For years, stingy employers have used the myth that geeks care only about technology -- and not money -- as an excuse to underpay and overwork them. If this dubious notion was ever true, it isn't any more, say experts. But money is only one of several key motivators, along with recognition from their peers, flexible work environments, or simply the opportunity and the tools to write tight code or solve a thorny problem.
"Money matters, of course, but mostly as public reward for a job well done," says Munger. "Instead of an end-of-year holiday bonus, though, it's far better to walk into their work area with crisp $100 bills and reward victories throughout the year. For engineers who've spent extra time crashing on the job, I have sometimes bought a weekend getaway at a hotel resort for the whole family to enjoy after the project is done. Spouses appreciate that the company recognizes their sacrifice as well."
A job well done -- and recognized as such by management -- goes a long way to keeping the tech staff happy and motivated.

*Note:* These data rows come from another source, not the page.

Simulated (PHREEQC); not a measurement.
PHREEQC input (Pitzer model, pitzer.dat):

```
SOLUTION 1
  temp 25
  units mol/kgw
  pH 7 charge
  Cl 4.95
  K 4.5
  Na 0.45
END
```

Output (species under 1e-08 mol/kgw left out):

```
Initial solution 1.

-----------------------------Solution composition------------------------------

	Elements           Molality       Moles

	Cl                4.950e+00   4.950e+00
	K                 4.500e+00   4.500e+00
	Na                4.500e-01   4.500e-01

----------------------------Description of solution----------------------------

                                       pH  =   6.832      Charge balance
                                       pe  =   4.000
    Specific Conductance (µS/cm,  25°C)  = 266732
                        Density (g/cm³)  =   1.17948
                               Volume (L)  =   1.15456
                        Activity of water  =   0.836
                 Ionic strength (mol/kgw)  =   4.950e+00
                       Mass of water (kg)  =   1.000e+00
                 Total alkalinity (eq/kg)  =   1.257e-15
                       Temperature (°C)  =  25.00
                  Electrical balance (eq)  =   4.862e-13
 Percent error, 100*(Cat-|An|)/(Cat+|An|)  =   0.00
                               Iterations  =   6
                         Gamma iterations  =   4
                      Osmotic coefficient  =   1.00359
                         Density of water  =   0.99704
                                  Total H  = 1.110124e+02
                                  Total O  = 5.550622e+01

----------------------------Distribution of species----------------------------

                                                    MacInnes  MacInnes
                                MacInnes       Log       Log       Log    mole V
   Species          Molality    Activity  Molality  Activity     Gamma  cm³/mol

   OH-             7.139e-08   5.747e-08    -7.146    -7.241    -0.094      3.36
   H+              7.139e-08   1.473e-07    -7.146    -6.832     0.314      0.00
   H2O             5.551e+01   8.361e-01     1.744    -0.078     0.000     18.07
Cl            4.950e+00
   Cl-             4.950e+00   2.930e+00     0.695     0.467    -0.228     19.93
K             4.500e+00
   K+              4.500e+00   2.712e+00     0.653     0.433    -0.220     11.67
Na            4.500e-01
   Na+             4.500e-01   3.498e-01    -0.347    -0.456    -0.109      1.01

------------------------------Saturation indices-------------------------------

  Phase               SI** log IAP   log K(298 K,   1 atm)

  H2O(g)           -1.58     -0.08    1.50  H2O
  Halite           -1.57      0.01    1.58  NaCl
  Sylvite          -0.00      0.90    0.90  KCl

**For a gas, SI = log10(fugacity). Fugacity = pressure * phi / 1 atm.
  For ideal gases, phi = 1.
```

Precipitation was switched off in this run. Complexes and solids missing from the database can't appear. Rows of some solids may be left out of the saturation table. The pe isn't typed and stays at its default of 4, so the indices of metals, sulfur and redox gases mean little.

"Geeks build stuff, and there is no greater sense of achievement than seeing their app live and in use," says Devanshi Garg, COO for Icreon, a tech consulting and development company. "Give them visibility; show off photographs or promotion material of the project, share the usage statistics, and tell the stories at internal staff meetings or events. Don't forget to celebrate victories together."
Even simple praise can do the trick -- just as it does with the rest of the nongeek staff, notes Suddreth.
"The old adage that geeks like to stay hidden in the dark while hand jamming away at their computers is really a thing of the past," he says. "They want to be appreciated and recognized just like anyone else in the organization. So be sure and give them a shout-out when they do a good job."